Today’s post comes from perennial sophomore Bubby Spamden, a more-or-less permanent fixture at Wendell Wilkie High School.
Hey, Mr. C.,
OK, so I get it that you’re not interested in signing a permission form so I can donate my brain to science. I didn’t think you would do it but I figured it couldn’t hurt to ask.
Anyway, that means I’m going to have to go back to school (again) in about a month, and the whole Wilkie High experience will happen to me one more time. Oh well. I guess they’d miss me if I was gone – I’ve been there so long I pretty much have seniority over all the teachers and administrators anyway, and they ask me how stuff ought to be done.
Imagine that – THEM asking ME for advice!

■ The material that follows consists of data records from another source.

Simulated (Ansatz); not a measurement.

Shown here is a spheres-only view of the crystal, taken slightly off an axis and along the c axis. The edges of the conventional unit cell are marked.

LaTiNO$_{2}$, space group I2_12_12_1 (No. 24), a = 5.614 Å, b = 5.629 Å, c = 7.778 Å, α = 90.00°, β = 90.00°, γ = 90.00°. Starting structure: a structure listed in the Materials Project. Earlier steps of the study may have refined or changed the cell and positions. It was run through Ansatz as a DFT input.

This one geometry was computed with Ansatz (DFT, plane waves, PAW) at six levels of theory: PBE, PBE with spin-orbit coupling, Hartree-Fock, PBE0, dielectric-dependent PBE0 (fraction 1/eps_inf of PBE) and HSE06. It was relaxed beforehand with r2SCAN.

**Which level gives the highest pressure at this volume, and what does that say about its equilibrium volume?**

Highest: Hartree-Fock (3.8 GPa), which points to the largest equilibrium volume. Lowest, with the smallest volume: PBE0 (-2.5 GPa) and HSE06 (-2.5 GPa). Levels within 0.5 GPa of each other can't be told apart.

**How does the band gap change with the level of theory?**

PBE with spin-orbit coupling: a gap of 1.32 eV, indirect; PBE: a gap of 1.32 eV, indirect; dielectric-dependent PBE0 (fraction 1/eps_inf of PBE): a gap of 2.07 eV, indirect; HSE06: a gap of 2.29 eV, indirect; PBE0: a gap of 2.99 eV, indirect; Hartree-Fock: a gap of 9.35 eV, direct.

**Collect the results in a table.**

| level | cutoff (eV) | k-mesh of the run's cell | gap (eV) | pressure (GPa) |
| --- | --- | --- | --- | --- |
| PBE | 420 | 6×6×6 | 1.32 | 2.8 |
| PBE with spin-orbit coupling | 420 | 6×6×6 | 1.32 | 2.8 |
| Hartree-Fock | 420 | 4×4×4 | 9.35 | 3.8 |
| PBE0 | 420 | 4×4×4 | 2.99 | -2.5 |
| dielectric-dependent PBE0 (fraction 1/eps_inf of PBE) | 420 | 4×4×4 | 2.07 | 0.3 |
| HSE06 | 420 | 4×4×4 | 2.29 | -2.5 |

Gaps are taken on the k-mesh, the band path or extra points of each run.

One year in early August Principal Peepers was just starting at Wilkie and he got visited by a delegation of parents saying he should change the lunchroom routine around to “the way it used to be” about 5 years earlier.
They had all heard it was better back then but nobody could recall exactly what was different about it.
The teachers weren’t much help. The youngest ones hadn’t been at the school that long and the old timers had gone through so many different lunch management schemes everything was just a blur to them.
So they asked me, figuring that I had such a famous history of breaking lunchtime rules I must be an expert on every single regulation throughout all of time.
“And your brain is young,” Principal P. told me, “so you can call up the details at will.”
But what he didn’t know is that I’d been pretty much sleep deprived my whole time at Wilkie – at first because I was a late-night-TV junkie, and then from staying up super-late to use the computer on the sly because my folks wouldn’t let me on the internet unless one of them was in the room to monitor my “activity”. So I didn’t remember either. But what was worse – I didn’t know I didn’t remember.
There’s this new research that explains it – they say being sleep deprived really opens up your mind to retaining false memories. So like your mind is really open to suggestion and you take something totally fictitious and buy into it like it’s real. My dad says Sara Palin has this same problem, so I know I’m in good company. Famous company anyway, which I think is pretty much the same thing.
Anyway, here are the rules I told them we’d had for lunch five years before. They questioned me pretty hard about it, but I stuck to my guns.
- The lunchroom lights must be kept super low.
- Everyone comes to lunch in costume.
- Extra points for extra appendages.
- Talking is allowed in as many languages as possible.
- Food and drink should be served smoking.
- There’s live music, but the band only plays one tune.
Anyway, nobody in the administration stepped up to “champion” my version of the rules and they wound up going with something pretty standard about keeping your voices down and your fingers off of other people’s plates.
Later on I realized that the “rules” I remembered were not from Wilkie High – that was a false memory I picked up from the Star Wars cantina scene.
Oops! My bad, but we almost had an awesome cafeteria that year!
Your pal,
Bubby
When have you been convinced a false memory was true?